HistoryViewLinks to this page Revision from: 2013 November 21 | 11:37 am
This is the revision from 2013 November 21 at 11:37 amView the current live version of the article.

This page covers the scenarios that are driving the Availability work that the Automation WG is undertaking.

Introduction

The goals of this workgroup are to describe automation scenarios in the context of availability. The scenarios range from simple operational tasks that are carried out automatically on a day-to-day basis, to high availability scenarios where failover activities ensure that the business recovers quickly or even stays up 24x7 through automation, up to disaster recovery scenarios where automated data replication and site switch procedures help to achieve a continuous or near-continuous availability solution for the business.

With availability, the concept of an Availability Resource is introduced. It has different status information, most importantly, it distinguishes:

  • observed status - in what status is the Availability Resource right now?
  • desired status - in what status should the Availability Resource be?
  • compound status - does observed and desired status match?

Availability Resources can also be collections of other Availability Resources to represent redundancy in various forms, for example a primary member with multiple cold standby backup members. In another use case, an Availability Resource represents a replication group with a primary data source and a secondary copy of it. Replication can be done synchronously or asynchronously.

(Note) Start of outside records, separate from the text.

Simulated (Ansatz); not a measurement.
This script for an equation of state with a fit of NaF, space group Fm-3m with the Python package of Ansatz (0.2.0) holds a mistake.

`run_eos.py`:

Finally, Availability Resources have a history. Looking at the history, it is possible to forecast their behaviour in the future, for example, projecting the expected planned downtime of an Availability Resource or to compute a Mean-Time-To-Repair (MTTR) value.

Along with these attributes, a list of advanced automation scenarios come along that all together seem to justify the introduction of the concept of Availability Resources with their own scenarios and specification based on top of Automation.

Scenarios

Provide service to list workloads

Workloads are single entities or groups of entities executed on a server for the purpose of fulfilling a particular business value. Examples are started tasks on a z/OS system, a middleware subsystem consisting of several processes / address spaces or even multi-tiered business applications that can span multiple servers. This scenario is about listing all or selected workloads to retrieve status information or further associated workload-specific details.

Provide service to start and stop workloads

This scenarios builds on the scenario introduced above. Understanding the observed status of a given workload, this scenario is about starting and stopping such a workload in an automated way.

Provide service to obtain redundancy information for a workload

  • Owner: Jürgen Holtz, Tim Frießinger
  • Scenario: tbd

This scenario allows a consumer to retrieve redundancy information for a workload. Basically, this means that a list of members in a workload is returned with the function in terms of redundancy and the status of each individual member. So, for example, one member can be the designated primary (= active) member, while others are backup (= inactive) members.

Provide service to failover primary workload

  • Owner: Jürgen Holtz, Tim Frießinger
  • Scenario: tbd

A workload that has been configured to contain one primary member and one or more backup members is said to be highly available. In the case of planned or unplanned outages, one of the backup members can take over the work of the primary member, if the primary member is not available. This scenario describes the steps to failover the primary workload to one of its backup members in case of a planned outage. Note that the automatic failover in case of an unplanned outage is inherent to the automation system (= service provider) used responsible for keeping this workload highly available.